Zn = Zn/2 * Zn/2 (when n is even)
Zn = Z * Zn-1 (when n is odd)

The compiler generates fast code by inlining the recursive invocations of this function. Recursion is ended with specialization for n = 2. Therefore, optimal code for calculating an arbitrary exponent can be generated with a simple recursive definition. In addition, the calculatePower() function also calculates the (squared) radius to avoid calculating it separately.

The calculateFast() function contains the main loop for calculating fractal with integral exponent. It is parametrized with both the variant and the exponent value and calls appropriate adjust() and calculatePower() functions to create all possible combinations of variants and exponents.

There are also calculatePowerSSE2() and calculateFastSSE2() functions which works the same way as the regular ones, except they calculate two points simultaneously by using the SSE2 registers and instructions. The calculateStepSSE2() function performs a single step of the loop. After each step the radius of both points is compared with the bailout value. When a point exceeds the bailout radius, the result is stored, and when both points are already calculated, iteration is stopped.

The RepeatStepsSSE2 template clones the calculateStepSSE2() function the given number of times, depending on the STEPS parameter, by invoking itself recursively with number of steps decreased by one. This way multiple steps can be executed one after another in a single loop iteration, which speeds up the calculations. The AutoStepsSS2 is a helper class used to determine the number of steps depending on the exponent. The optimal number was found by experimenting - it's two steps for exponents from 2 to 5 and one step for higher exponents. Larger number of steps makes the code too big to fit in the instruction cache so there is no gain of performance.

Note that because templates are used, the compiler actually inlines all the code in the calculateFast() and calculateSSE2() functions. The templates and helper functions only describe how this code is generated for each combination of the variant and the exponent. Doing the same in pure assembly language would be almost impossible. This is exactly what metaprogramming or generative programming is all about.
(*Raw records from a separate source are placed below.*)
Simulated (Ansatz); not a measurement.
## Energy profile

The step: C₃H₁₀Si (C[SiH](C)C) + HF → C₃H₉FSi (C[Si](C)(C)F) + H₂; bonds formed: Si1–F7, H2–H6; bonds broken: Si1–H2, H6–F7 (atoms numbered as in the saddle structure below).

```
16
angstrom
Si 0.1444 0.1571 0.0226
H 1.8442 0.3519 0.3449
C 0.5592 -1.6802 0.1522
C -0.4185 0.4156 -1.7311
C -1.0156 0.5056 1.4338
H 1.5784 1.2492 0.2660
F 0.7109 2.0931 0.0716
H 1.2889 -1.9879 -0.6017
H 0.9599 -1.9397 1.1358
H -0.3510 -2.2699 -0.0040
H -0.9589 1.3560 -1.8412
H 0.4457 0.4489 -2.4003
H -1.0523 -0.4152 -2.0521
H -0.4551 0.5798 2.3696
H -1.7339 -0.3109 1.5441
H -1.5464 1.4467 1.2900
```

What's more, the number of variants and the maximum allowed exponent can be easily increased without significant changes in the code. Otherwise the number of required functions would grow very fast or they would have to contain conditional code which would be significantly slower.

Functor Factories

Algorithms do not use static polymorphism (i.e. templates) but rather dynamic polymorphism (i.e. virtual methods). The reason is that the cost of the virtual function is very small (it's just called just once for every point) and the generated code doesn't become too huge. It also makes the code a bit easier to use, because only the abstract base class is exposed as the public interface and the templates are just implementation details. Combining inheritance of interface with implementation based on templates is a very powerful programming technique.

The implementation must provide factory functions for creating appropriate objects based on run-time parameters, such as the variant and the exponent. This leads to an interesting problem of creating instances of template classes whose parameters are static (defined at compile-time) based on dynamic parameters (run-time variables).

Selecting class template at run-time based on an enumeration requires a switch statement with separate case for each enumeration value. This switch statement is enclosed in the create() method of the VariantDispatcher class. Note that static methods are used instead of simple functions because class templates are much more flexible than function templates.

Selecting template based on the exponent, which is an integer from 2 to MaxExponent, is done by the create() method of the ExponentDispatcher class. It compares the run-time parameter exponent with its template parameter EXPONENT and if it doesn't match, it recursively calls another instance of itself with EXPONENT decreased by one. Recursion is finished with a specialization which returns NULL. Using this technique, the maximum allowed exponent can be changed by simply changing the value of one constant and the compiler will automatically generate code for higher exponents. Note that a similar approach could be used for enumerations, but using a switch statement seems more elegant.

There are two kinds of functors: those which depend only on the variant (because the exponent is passed at run-time as a fractional number) and those which depend on both the variant and the exponent (that includes the "Fast" functors and the SSE2 functors). To avoid creating separate dispatchers for different functor, they are written in a generic way by using template template parameters. The dispatcher's create() method calls the create() methods of the appropriate specialization of the passed template class, based on the run-time value of the parameter (either variant or exponent). This is demonstrated using the following pseudo-code:

template<typename BASE, template<Variant VARIANT> class FACTORY>
class VariantDispatcher
{
    template<typename PARAMS>
    static BASE* create( Variant variant, const PARAMS& params )
    {
        return FACTORY<variant>::create( params );
    }
};
template<typename BASE, template<int N, Variant VARIANT> class FACTORY>
class ExponentDispatcher
{
    template<typename PARAMS>
    static BASE* create( int exponent, Variant variant, const PARAMS& params )
    {
        return FACTORY<exponent, variant>::create( params );
    }
}

Of course this is a simplification, as template parameters must be compile-time constants, but it demonstrates what these two classes effectively do.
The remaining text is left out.